In this post we’ll cover the importance of gradually discontinuing the use of training tools. Though these tools are helpful during training, they shouldn’t be relied on forever.

Koda graduated from our main program when he was about 6 months old, and came back for a week long refresher course.

During our refreshers, we are working on whatever individual items that particular dog needs. In Koda’s case, there were a few things that we needed to cover. Koda was young when he graduated, so we were not able to ask too much of him in terms of duration exercises. We were able to increase the duration of all of his stays and places going forward, no matter what the environment.

Koda also had developed a reluctance to jump into the car. He struggled with this when we first started working with him, and we worked through it. After a long break from car rides, he became a little apprehensive about them again, but it only took us about 15 minutes to get him back on his A-game.

We also wanted to fade out Koda’s training tools while he was with us for his refresher training week. Training tools are very useful when dogs are going through the learning process, but we always want to have an exit strategy for the dogs. People should be working towards phasing these tools out as the dog progresses, rather than relying on them forever.

After a week spent working on these skills, we took Koda back home for an in-home private lesson. We showed his owners how to get him in and out of their large SUV, and went on a nice walk with him. There is no better feeling than a relaxing walk with a dog walking on a loose leash at your side, totally in sync with you. We have followed up with the owners since Koda went home, and he is still doing great and is perfectly mannered wherever they take him.

How Do You Fade Out Training Tools?

First of all, let’s establish what we mean by “training tools”. A training tool is any item that we are using to help us establish better behavior from the dog. Most commonly, this is some type of training collar. It could be a slip collar, a prong collar, a martingale, electric collar, head halter, or a Starmark collar. Other training tools can be things like a Pet Corrector or a muzzle.

When we start a training program with a new dog, we evaluate them to figure out which training tools are the right fit. Not every dog is a candidate for every tool. Once we have the right selection made, we start introducing the dog to the tool and make sure that they understand it. A key part of our transition lessons with owners is making sure that the owners also have a very clear picture of how the tools work.

We expect dogs to use their tools for at least 30-60 days after graduation. This gives the dog and owner plenty of practice time, but really there is no rush. Some people fade tools out in a month, others it might take a year. Koda’s owners had mostly stopped using them, but wanted to make that final step toward getting rid of his prong collar. We accomplished this with Koda, and now he can perform all of his obedience with just a flat collar.

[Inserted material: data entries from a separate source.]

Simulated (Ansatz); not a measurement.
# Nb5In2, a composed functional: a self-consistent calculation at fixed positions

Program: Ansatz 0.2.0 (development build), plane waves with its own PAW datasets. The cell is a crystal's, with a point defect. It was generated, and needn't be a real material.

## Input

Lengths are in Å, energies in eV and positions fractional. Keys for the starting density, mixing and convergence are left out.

The one caveat that we gave his owner is the same one that we give to all our clients. If your dog is off leash in an uncontrolled setting, you should always have a safety net. Dogs are still animals at the end of the day, and no dog will ever be 100% reliable every time. Our recommendation for off leash work is that the dog either have a long line or an electric collar. Either tool will allow them to enjoy lots of freedom in a safe manner.